This past week on Instagram I’ve been sharing images of what I’m calling nature’s Halloween. While people in my neighborhood are staging ghastly scenes in their front yards, I’m seeing both the stark beauty and the raw death and destruction that is revealed in nature all around us if we simply pay attention.
Neighborhood Halloween displays also pale in comparison with the frightening realities taking place in our world. Global warming is frightening (and very real). Changing weather patterns have brought terrifying hurricanes and devastating floods and destruction along the coastlands of North America, while wildfires are frightening those of us who dwell in the tinder-dry American West.
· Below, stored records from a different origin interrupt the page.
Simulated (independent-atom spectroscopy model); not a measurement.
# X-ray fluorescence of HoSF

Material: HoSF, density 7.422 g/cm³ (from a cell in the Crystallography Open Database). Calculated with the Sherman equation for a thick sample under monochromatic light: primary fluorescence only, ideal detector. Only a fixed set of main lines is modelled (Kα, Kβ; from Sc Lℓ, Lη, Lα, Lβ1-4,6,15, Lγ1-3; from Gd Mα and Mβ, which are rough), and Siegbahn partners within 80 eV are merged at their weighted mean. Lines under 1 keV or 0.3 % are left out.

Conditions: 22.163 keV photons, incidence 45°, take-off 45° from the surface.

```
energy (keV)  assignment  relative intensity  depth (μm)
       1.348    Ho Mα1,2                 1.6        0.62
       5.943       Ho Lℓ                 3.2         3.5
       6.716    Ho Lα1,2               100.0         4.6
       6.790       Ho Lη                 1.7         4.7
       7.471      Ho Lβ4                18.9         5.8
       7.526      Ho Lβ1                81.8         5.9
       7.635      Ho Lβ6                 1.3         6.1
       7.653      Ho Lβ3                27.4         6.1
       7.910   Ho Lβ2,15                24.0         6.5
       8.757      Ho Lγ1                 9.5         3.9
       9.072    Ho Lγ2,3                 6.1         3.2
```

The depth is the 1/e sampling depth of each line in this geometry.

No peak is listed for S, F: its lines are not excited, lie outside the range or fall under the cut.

Both this summer and last, I traveled to places in Colorado that had been devastated by fire. Nature’s Halloween includes these blackened graveyards where the only haunting indicators of all the life that perished here are pine skeletons and blackened earth.
What do you think it will take for us to pay as much attention to the state of “this fragile earth, our island home” (as Eucharistic Prayer C in the Episcopal Book of Common Prayer so eloquently reminds us) as we do to our Halloween and Christmas decorations? What will get us to look beyond what divides us politically to the frightening future that ought to unify us? How can we be working together to change the way we live so that future generations can simply have the opportunity to thrive here?
I don’t have a lot of answers, but I know, for me, it begins by approaching the world with love. Many of us are understandably frightened, and my goal is to engage everyone I meet with compassion, as another of God’s beloved children—frail, and imperfect, and sometimes frightening as we are. As I noted last week, we Christians are all equipped and called to be mystics. We can listen to the Holy Spirit, speaking in and through us, to do our part in making the world a less terrifying place.
What frightens you most this Halloween? How is the Holy Spirit calling you to respond?